Krakow day 2: the first actual day

I set my alarm for 7.30am which is pretty early for someone who didn’t get to her boat until gone 10pm but I needed to run over to the Carrefour for bread for breakfast and then, having eaten it, I needed to walk 11 minutes down the road to get the bus to the salt mines. I had a ticket for the Tourist Tour at 10am, having heard that it’s one of those places you should get to early.

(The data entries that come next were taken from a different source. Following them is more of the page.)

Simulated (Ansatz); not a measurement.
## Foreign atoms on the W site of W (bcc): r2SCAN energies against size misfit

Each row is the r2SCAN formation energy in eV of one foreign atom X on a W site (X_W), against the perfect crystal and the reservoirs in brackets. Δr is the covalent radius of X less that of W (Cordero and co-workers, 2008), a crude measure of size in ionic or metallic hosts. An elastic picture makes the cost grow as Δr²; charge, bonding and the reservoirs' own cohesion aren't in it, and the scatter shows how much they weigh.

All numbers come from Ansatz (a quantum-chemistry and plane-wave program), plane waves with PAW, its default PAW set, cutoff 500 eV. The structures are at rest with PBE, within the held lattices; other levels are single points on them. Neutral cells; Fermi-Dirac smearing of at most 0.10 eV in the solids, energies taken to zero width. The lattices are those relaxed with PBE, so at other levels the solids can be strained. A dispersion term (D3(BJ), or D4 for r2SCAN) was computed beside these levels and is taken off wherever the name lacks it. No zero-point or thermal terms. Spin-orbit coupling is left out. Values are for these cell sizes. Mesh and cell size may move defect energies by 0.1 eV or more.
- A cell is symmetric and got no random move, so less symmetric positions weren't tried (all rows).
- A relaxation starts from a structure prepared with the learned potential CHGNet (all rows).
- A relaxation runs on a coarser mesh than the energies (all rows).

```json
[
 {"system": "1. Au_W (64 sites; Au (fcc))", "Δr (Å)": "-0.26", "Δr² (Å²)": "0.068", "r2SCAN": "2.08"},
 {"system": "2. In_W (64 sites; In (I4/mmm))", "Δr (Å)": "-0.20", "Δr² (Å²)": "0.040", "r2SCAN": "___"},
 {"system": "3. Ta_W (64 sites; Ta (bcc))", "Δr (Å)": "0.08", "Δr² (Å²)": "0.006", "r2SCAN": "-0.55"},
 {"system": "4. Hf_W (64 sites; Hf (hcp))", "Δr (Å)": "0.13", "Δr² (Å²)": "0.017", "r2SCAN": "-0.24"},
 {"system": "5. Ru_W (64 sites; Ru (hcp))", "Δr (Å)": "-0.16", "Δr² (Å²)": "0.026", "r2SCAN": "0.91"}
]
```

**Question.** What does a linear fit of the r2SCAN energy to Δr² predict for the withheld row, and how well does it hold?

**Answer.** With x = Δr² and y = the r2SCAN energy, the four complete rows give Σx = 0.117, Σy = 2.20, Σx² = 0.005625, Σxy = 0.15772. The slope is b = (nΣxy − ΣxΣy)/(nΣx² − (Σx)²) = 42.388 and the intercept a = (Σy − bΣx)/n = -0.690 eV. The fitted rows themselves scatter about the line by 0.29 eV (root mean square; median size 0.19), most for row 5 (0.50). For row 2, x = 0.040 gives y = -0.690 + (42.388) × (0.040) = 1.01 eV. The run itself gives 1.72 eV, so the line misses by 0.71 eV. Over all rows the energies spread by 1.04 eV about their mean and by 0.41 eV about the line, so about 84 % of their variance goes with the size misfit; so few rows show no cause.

Well, the mine is pretty incredible. We were led through three levels over an hour and a half but there are actually a lot more levels and we only got to about half its total depth. We saw passages and chambers and salt lakes, bits of old machinery, public licking spots, salt sculptures, all sorts. We had a couple of stops on the way down – there’s a chamber with a shop and cafe two-thirds of the way through where we lost “the mother”, who turned out to be “Irene’s mother” who’d wandered on with the English-speaking group in front of us. At the end, we were left in a big red-lit chamber to find out own way out, which meant that we could shop or go to the underground restaurant or to the museum or just queue for the elevator. I assumed the elevator was near the queue but we had probably at least another kilometre of striding through more passageways, getting mixed up with groups going in at least two other directions until we reached the lift – not the one our tour guide had pointed at on the way down, either. Despite them counting us through the gate, there were 8 too many to fit in the elevator so the guide who’d brought us had to wait. At the top was a shop but after I’d dithered over what to buy, if anything, the card system went down. Turned out it went down all over the complex, so I had to get some cash out right back at the beginning of the tour to buy some salt and an ice cream and I bet that ATM went dry pretty quickly, since it’s right next to the ticket desks and their card machines weren’t working either.

I’d arrived at the mining town not long after 9am and it was 2.30pm by the time I got back to Krakow, so I headed straight for Wawel Castle, which is almost right opposite my boat. It’s a natural limestone hill which has had fortifications on it for hundreds of years. You can just wander around and look at everything but you can also book tours. I went for the Between the Walls tour, which was pretty short but at least got me out of the sun, which took me below ground into the medieval bit of the walls and into the gap between the inner and outer defensive walls, which featured “how defensive walls work”, “how Wawel Hill came to be”, “how the dinosaur died out” and “the dragon under the castle”. By the time I emerged into the sun again, it was a little less sunny and a bit more cloudy and I was running out of energy. I made my way back down the other side of the hill, crossed the river and finally ate the lunch I’d been carrying around all day. Then I lay on my bunk for a while as the rain hammered down outside and when it was finished, I ran across the road to the Carrefour for some chocolate and some juice for breakfast and decided, since it was dry and pretty warm, I’d walk down the river to look at Wawel Hill in the dark and then cross the river and walk along the other side and look for the dragon (which does not photograph well in the dark). So that’s what I did.

Tomorrow’s job is to get that dragon in daylight and to get up to the Old Square. I have more time than I thought before I have to get back to the airport so I don’t have to get up too early and I already have the bread for tomorrow’s breakfast so I can have a slightly lazier morning than I had today.